On Fri, 6 Dec 2024 at 15:15, Eric Dumazet edumazet@google.com wrote:
On Fri, Dec 6, 2024 at 3:49 AM Dmitry Safonov 0x7f454c46@gmail.com wrote:
[..]
@@ -585,8 +589,14 @@ int inet_diag_dump_one_icsk(struct inet_hashinfo *hashinfo,
err = sk_diag_fill(sk, rep, cb, req, 0, net_admin); if (err < 0) {
WARN_ON(err == -EMSGSIZE); nlmsg_free(rep);
if (err == -EMSGSIZE) {
attr_size <<= 1;
if (attr_size + NLMSG_HDRLEN <=
SKB_WITH_OVERHEAD(32768)) {
cond_resched();
goto retry;
}
} goto out; } err = nlmsg_unicast(net->diag_nlsk, rep, NETLINK_CB(in_skb).portid);
To my personal taste on larger than 327 md5 keys scale, I'd prefer to see "dump may be inconsistent, retry if you need consistency" than -EMSGSIZE fail, yet userspace potentially may use the errno as a "retry" signal.
I do not yet understand this point. I will let you send a patch for further discussion.
Let me explain my view. It's based on two points: (a) TCP-MD5/AO-diag interfaces are mostly used for debugging/investigating/monitoring by tools alike ss. Without a side-synchronisation, they can't be used by BGP or other tools/tests to make decisions as the socket is controlled by another process and the resulting dump may be incomplete, inconsistent or outdated. (b) The current default of optmem_max limit (128Kb) allows to allocate on a socket 655 TCP-AO keys and even more TCP-MD5 keys. Some of Arista's customers (I'd guess the same for other BGP users) have 1000 peers (for MD5 it's one key per peer on a listen socket, for AO might be higher).

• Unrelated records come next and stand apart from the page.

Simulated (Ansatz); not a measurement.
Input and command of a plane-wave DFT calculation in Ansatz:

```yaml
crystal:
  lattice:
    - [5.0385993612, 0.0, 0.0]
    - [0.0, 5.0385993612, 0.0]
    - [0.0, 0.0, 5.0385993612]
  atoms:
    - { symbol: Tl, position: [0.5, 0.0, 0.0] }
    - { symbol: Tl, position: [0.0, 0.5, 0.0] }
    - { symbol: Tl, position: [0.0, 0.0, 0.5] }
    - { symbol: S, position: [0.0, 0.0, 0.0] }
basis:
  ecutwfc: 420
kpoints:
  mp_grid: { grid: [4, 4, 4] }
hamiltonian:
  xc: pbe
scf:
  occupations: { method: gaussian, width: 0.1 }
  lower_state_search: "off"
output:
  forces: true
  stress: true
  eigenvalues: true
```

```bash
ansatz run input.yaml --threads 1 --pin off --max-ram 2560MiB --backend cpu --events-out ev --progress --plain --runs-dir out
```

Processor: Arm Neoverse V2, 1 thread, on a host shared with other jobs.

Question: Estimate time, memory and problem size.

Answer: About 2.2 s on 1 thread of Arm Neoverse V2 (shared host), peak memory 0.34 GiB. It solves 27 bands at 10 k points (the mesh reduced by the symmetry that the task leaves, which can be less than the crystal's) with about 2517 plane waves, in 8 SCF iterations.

I think the situation that's being addressed here is a race and potentially it's rare to hit (I have to run a reproducer in a loop to hit it). That's why in my view a re-try jump is too big of a hammer. And failing with -EMSGSIZE on 327+ keys scale sounds slighly worse than just marking the resulting dump as inconsistent and letting the user decide if he wants to re-run the dump or if the dump is "good enough" to get a sense of the situation. I would even say "the dump is inconsistent" has its value as a signal that the keys on a socket change right now, which may be useful.
Regarding the patch, my attempt was in this thread: https://lore.kernel.org/all/20241113-tcp-md5-diag-prep-v2-1-00a2a7feb1fa@gma...
However, I should note that I'm fine with either of the approaches (userspace to retry on EMSGSIZE or to get an inconsistent dump and decide what to do with that). I'm somewhat looking forward to switching to problems (1)/(3)/(4) from the cover-letter and adding TCP-AO-diag, rather than being stuck arguing about what's the best solution for quite a rare race :-)
Thanks, Dmitry